Seth Lipsky

Seth Lipsky

Opinion

Hiking wages with worthless dollars

The most startling thing about President Obama’s State of the Union message is what he failed to say about the minimum wage. “Today the federal minimum wage is worth about 20 percent less than it was when Ronald Reagan first stood here,” he declared Tuesday night.

But wait, wasn’t the minimum wage $3.35 an hour throughout Reagan’s two terms? Isn’t it now $7.25 an hour? How does that add up to a drop in value by 20 percent? The president glided right past that point. Maybe he thought nobody would notice.

It strikes me that the president owed the country more of an explanation. After all, he spoke exactly on the 100th anniversary of the start of the Federal Reserve System. The central bank is about to begin its second century. Obama made no reference to any of that history.

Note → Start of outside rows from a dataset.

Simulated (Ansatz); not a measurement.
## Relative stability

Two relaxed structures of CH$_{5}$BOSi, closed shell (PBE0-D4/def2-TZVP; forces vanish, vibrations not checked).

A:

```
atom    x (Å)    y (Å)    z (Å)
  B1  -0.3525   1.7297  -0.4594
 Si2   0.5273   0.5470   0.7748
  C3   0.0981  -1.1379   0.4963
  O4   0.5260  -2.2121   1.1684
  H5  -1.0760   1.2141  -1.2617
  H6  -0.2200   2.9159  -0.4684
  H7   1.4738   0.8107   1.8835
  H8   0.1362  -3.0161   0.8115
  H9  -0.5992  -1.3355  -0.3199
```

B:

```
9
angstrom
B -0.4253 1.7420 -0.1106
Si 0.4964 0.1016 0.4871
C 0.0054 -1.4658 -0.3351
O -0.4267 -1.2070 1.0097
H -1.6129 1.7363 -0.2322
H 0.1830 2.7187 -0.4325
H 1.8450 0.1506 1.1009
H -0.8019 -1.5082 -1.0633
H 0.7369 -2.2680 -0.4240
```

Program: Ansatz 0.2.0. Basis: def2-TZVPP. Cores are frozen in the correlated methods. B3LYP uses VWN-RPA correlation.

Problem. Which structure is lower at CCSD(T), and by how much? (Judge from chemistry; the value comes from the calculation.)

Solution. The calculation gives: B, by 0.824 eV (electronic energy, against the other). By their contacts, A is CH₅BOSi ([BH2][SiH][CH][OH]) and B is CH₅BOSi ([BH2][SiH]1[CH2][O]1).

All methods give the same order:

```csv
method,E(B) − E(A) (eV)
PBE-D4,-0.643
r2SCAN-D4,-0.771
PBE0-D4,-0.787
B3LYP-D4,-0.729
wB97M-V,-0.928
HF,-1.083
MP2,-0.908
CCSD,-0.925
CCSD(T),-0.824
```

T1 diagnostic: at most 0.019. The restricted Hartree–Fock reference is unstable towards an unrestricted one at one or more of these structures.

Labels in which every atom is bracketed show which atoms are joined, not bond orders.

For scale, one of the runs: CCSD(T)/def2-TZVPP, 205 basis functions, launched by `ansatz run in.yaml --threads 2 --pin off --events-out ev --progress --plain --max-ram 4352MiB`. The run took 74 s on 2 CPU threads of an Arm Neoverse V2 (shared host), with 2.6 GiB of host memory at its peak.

Yet a century ago Congress refused to agree to a Federal Reserve until there was a promise about the value of the dollar: It insisted on having the Federal Reserve Act state that it would not lead to an end of the convertibility of the dollar into gold.

That legislative promise came to an end in a series of defaults that started in the Great Depression and ended under President Richard Nixon. By the mid-1970s, America had moved to a fiat currency, meaning a dollar that is not redeemable by law in anything of value. Only what one critic calls “irredeemable electronic paper ticket money.”

The minimum-wage crisis is a sign that fiat money is not working. It’s not, after all, that the nominal minimum wage has failed to go up (it’s been raised seven times since Reagan). It’s that the value of the dollar has collapsed. Today it has a value of only a 1,250th of an ounce of gold, a staggering plunge from an 853rd of an ounce on the day Obama took office.

Gold certainly isn’t the only way to measure what a dollar will buy; Obama appears to be using the consumer price index to reckon the decline in the minimum wage. Obama comprehends that by any measure, a 20 percent decline in the value of the minimum wage since the Reagan years is serious.

Tuesday night, Obama endorsed a proposal by Sen. Tom Harkin (D-Iowa) and Rep. George Miller (D-Calif.) to raise the minimum wage by a staggering 39 percent, to $10.10 an hour. But what’s the point of raising the minimum wage if you’re going to run down the value of the dollar?

Today a person has to work 173 hours at the minimum wage to earn an ounce of gold; by the end of Reagan’s presidency, it took only 125 hours. The Harkin-Miller bill would get closer to the Reagan years. But how long would that last?

How is a person to know what his or her wages will be worth if the dollar is always jumping around? Banks and businesses are beset with the same problem. Wouldn’t it be better to focus less on the minimum wage and more on stabilizing the dollar, just as Congress insisted on when it set up the Fed?

Obama has been in office for five years now and has avoided the monetary question at every turn. He has been praising his first Fed chairman, Ben Bernanke, who is leaving us a dollar worth less than half of what it was when he began. Janet Yellen, who’s set to succeed Bernanke, is promising policies that could drive the value of the dollar down further.

It’s not entirely their fault. In 1978, Congress passed the Humphrey-Hawkins law, which gave the Federal Reserve a dual mandate. The Fed must, on the one hand, protect the value of the dollar; on the other, it has to try to bring about full employment.

Even the liberals foresaw trouble. When the bill was passed, The New York Times warned that the law “would play a cruel hoax on the hard-core unemployed, holding before them the hope — but not the reality of a job.”

At the time, unemployment was 6.1 percent. It has been above 8 percent for much of Obama’s presidency and above 7 percent for almost all of it. Isn’t it time Congress looked at Humphrey-Hawkins and other laws that govern the Fed to see if they helped cause of the Great Recession?

That would have been a presidential-scale challenge for the Congress. The Joint Economic Committee has proposed a bipartisan Centennial Monetary Commission to review the first century of the Federal Reserve.

Obama himself says that Americans are tired of “stale political arguments.” If so, rescuing the dollar is the place to start.